Measure of angle  - AMC-10A, 2019- Problem 13


Let $\triangle A B C$ be an isosceles triangle with $B C=A C$ and $\angle A C B=40^{\circ} .$ Construct the circle with diameter $\overline{B C}$, and let $D$ and $E$ be the other intersection points of the circle with the sides $\overline{A C}$ and $\overline{A B}$, respectively. Let $F$ be the intersection of the diagonals of the quadrilateral $B C D E .$ What is the degree measure of $\angle B F C ?$

,

  • $90$
  • $100$
  • $105$
  • $110$
  • $120$

Key Concepts


Geometry

Circle

Triangle

Suggested Book | Source | Answer


Suggested Reading

Pre College Mathematics

Source of the problem

AMC-10A, 2019 Problem-`13

Check the answer here, but try the problem first

$110^{\circ}$

Try with Hints


First Hint

According to the questation we draw the diagram. we have to find out \(\angle BFC\)
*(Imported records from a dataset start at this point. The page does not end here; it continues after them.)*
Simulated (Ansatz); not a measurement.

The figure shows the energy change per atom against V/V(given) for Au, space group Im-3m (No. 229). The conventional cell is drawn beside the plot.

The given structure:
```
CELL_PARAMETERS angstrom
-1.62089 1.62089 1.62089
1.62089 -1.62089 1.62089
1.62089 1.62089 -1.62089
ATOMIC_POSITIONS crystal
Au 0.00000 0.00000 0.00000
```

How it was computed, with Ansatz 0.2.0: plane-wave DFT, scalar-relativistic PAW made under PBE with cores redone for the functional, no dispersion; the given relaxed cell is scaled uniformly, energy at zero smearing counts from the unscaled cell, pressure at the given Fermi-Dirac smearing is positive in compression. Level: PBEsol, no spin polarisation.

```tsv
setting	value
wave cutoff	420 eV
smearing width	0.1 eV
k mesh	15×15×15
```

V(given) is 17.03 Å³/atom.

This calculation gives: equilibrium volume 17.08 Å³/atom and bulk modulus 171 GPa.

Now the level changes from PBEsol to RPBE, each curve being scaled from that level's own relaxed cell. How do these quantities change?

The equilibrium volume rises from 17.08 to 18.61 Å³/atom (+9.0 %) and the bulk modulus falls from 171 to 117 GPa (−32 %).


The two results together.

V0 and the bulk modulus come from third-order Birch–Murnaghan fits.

Now \(\angle BEC\) = \(\angle BDC\) =\(90^{\circ}\) (as they are inscribed in a semicircle)

$\angle A C B=40^{\circ} .$ Therefore we can say that \(\angle ABC=70^{\circ}\) (as $\triangle A B C$ be an isosceles triangle with $B C=A C$)

Can you find out the value of $\angle B F C ?$

Now can you finish the problem?

Second Hint

As \(\angle ABC=70^{\circ}\) and \(\angle BEC=90^{\circ}\) Therefore $\angle E C B=20^{\circ}$( as sum of the angles of a triangle is\( 180^{\circ}\)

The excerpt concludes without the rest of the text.